Print Matters. Never Doubt It.

Look at this: 

Here we were, 4 in the morning, stumbling around the winter lawns of Hingham like three blind mice. That doesn’t sound stupid. That is stupid.

That said, all those hours in the car and furtive creeps up pitch-black driveways gave us perspective and appreciation, both for the people who deliver our newspaper and those who read it. Whatever they pay the delivery people, it’s not enough, and it’s more than a little depressing to think this debacle has been brought about by a desire to pay them even less. Whatever I’ve tipped delivery people in the past wasn’t enough.

And rather than be upset by all the complaints by longtime subscribers about abysmal service, it was actually heartening to realize how much so many people look forward to their Globe every morning. The least we owe them is getting the paper to them promptly. It’s on us. It’s all on us.

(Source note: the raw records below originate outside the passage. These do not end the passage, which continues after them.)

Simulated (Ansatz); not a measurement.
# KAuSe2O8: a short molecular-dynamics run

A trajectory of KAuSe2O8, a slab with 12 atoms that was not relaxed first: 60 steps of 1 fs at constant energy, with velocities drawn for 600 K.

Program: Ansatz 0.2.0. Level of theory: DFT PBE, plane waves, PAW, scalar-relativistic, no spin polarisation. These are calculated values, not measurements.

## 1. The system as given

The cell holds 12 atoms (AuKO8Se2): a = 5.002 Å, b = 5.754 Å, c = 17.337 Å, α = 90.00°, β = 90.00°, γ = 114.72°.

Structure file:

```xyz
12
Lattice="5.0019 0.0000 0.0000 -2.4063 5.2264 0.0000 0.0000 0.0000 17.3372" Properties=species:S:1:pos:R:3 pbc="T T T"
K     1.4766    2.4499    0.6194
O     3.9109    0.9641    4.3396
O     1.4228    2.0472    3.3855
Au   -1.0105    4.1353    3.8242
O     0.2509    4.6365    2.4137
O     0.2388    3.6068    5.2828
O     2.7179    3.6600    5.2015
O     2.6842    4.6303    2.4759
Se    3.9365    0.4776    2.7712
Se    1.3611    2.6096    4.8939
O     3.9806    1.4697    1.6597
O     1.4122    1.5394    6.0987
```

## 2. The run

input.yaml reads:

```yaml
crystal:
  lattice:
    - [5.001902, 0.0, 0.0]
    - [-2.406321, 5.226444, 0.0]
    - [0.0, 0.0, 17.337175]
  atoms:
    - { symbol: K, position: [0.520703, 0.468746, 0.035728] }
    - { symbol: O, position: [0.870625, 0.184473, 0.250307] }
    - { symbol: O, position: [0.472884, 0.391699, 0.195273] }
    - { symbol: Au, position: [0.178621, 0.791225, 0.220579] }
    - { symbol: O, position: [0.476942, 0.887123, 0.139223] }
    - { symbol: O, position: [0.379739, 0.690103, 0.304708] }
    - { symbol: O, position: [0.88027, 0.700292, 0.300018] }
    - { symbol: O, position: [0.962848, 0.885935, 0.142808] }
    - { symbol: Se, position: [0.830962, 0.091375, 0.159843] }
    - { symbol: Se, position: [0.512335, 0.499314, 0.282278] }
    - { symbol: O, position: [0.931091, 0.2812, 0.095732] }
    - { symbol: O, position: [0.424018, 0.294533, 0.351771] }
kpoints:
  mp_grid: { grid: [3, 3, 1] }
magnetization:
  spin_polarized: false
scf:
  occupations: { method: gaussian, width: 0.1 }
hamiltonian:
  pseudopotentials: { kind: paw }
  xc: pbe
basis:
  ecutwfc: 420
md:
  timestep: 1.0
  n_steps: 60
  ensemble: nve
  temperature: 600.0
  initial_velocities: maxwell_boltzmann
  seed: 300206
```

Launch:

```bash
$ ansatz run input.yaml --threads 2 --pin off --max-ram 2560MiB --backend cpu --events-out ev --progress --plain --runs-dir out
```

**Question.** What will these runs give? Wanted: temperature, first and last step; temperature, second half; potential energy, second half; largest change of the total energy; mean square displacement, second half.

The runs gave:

Look at that. If you’re doing something important, if you’re telling good stories, people want them. Print, online, skywriting, graffiti … if Serial was scrawled on the side of a building in one-sentence increments every day I’d go there and read it. There are still print ‘zines that thrive. Tell me a good story instead of boring on about what medium you need to tell it in.

A.

 

One thought on “Print Matters. Never Doubt It.

  1. In the 1970s at various times, I had paper routes for each of the three daily newspapers that served my little town in Oregon’s beautiful Willamette Valley. That sentence alone shows the deterioration of the daily newspaper, no? These papers were delivered from a bicycle, not a nice heated automobile.

    From my first route, for the local afternoon paper delivered Monday through Saturday, I remember one customer in particular. He was on disability and probably didn’t have two spare nickels to rub together. He’d pay his $2.00 monthly subscription charge the first time I went to collect every time, with an extra quarter for me. That impressed me with what an important job I had, at least for some of my customers.

    The second route, for the Oregonian, I had a customer who told me that if his paper wasn’t on the front porch by 5:30 a.m., he wouldn’t subscribe. When I went to the local supermarket parking lot to get my day’s bundle of papers, I’d grab one out of the bundle and make a special trip to his house to make sure he got his paper first thing in the morning. He was a good and loyal customer the entire time I had that route.

    Yeah, print mattered once upon a time, and so did service. They still matter. Maybe if a writer or two (or an editor or a publisher) took on a paper route for a month, they’d get a refresher course in that.